Notice that we are testing the conjunction of the two specifications.

Template specifications

We might wish to capture certain concepts as specifications, and repurpose them by instantiating them for different implementations. For example we could wish to define specifications for queues, stacks or some network protocol, or more abstractly for concepts such as monoids or abelian groups.

To do this with Minigun you can use the technique of template specifications (we could also call it parameterized or higher-kinded specifications). Python supports this naturally via functions, so we can template (or parameterize) our specifications as we otherwise would.

from typing import TypeVar, Callable
from minigun.specify import prop, context, check
import minigun.domain as d

S = TypeVar('S')
A = TypeVar('A')
def _stack(
    item_domain: d.Domain[A],
    stack_domain: d.Domain[S],
    initial: S,
    length: Callable[[S], int],
    push: Callable[[S, A], S],
    pop: Callable[[S], tuple[A, S]]
    ):

    @context(d.constant(initial))
    @prop('Initial stack is empty')
    def _initial_empty(s: S):
        return length(s) == 0

    @context(stack_domain, item_domain)
    @prop('Stack push increments size')
    def _push_inc(s: S, a: A):
        return length(push(s, a)) == length(s) + 1

    @context(stack_domain)
    @prop('Stack pop decrements size')
    def _pop_dec(s: S):
        if length(s) == 0: return True
        _, s1 = pop(s)
        return length(s) - 1 == length(s1)

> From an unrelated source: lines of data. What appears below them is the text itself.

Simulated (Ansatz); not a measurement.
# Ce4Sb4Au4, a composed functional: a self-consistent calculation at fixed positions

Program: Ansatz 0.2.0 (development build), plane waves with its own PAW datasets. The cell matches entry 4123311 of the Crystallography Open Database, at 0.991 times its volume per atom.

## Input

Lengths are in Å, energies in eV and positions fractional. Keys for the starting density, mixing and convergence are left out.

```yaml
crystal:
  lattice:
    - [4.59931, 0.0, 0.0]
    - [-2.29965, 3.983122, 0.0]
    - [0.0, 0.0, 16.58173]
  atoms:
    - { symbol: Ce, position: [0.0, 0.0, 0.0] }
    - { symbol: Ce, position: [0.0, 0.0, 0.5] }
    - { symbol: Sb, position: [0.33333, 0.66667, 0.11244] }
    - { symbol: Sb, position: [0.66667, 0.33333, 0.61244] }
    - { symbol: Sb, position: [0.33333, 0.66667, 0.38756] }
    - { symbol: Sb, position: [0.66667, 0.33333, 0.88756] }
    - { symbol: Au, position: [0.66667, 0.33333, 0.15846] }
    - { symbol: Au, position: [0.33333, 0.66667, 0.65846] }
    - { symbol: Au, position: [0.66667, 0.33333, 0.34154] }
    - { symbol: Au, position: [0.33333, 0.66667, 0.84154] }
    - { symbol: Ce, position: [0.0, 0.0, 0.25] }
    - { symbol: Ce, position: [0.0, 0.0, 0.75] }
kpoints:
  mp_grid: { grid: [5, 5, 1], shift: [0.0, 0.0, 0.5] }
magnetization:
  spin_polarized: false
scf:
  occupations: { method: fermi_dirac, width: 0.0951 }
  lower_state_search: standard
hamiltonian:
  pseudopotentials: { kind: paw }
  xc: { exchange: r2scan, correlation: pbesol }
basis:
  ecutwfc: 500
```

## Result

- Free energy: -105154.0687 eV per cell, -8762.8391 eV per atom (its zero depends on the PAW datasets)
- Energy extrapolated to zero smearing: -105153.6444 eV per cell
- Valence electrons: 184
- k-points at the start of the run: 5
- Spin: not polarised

    @context(stack_domain, item_domain)
    @prop('Stack push and pop are inverse')
    def _push_pop_inv(s: S, a: A):
        b, t = pop(push(s, a))
        return a == b and s == t

    return conj(
        _initial_empty,
        _push_inc,
        _pop_dec,
        _push_pop_inv
    )

# An implementation of an immutable stack of integers
def _push(xs: list[A], x: A) -> list[A]:
    xs1 = xs.copy()
    xs1.append(x)
    return xs1

def _pop(xs: list[A]) -> tuple[A, list[A]]:
    xs1 = xs.copy()
    x = xs1.pop(-1)
    return x, xs1

# A specification for the above implementation
_stack_int = _stack(
    d.int(), d.list(d.int()),
    [], len, _push, _pop
)

if __name__ == '__main__':
    import sys
    success = check(_stack_int)
    sys.exit(0 if success else -1)

What we are saying here is that [], len, _push and _pop together implements the specification of _stack, a relationship which is represented by _stack_int. We can then run check to test if the implementation adheres to the specification of _stack (at least for the unit test cases generated during that given run).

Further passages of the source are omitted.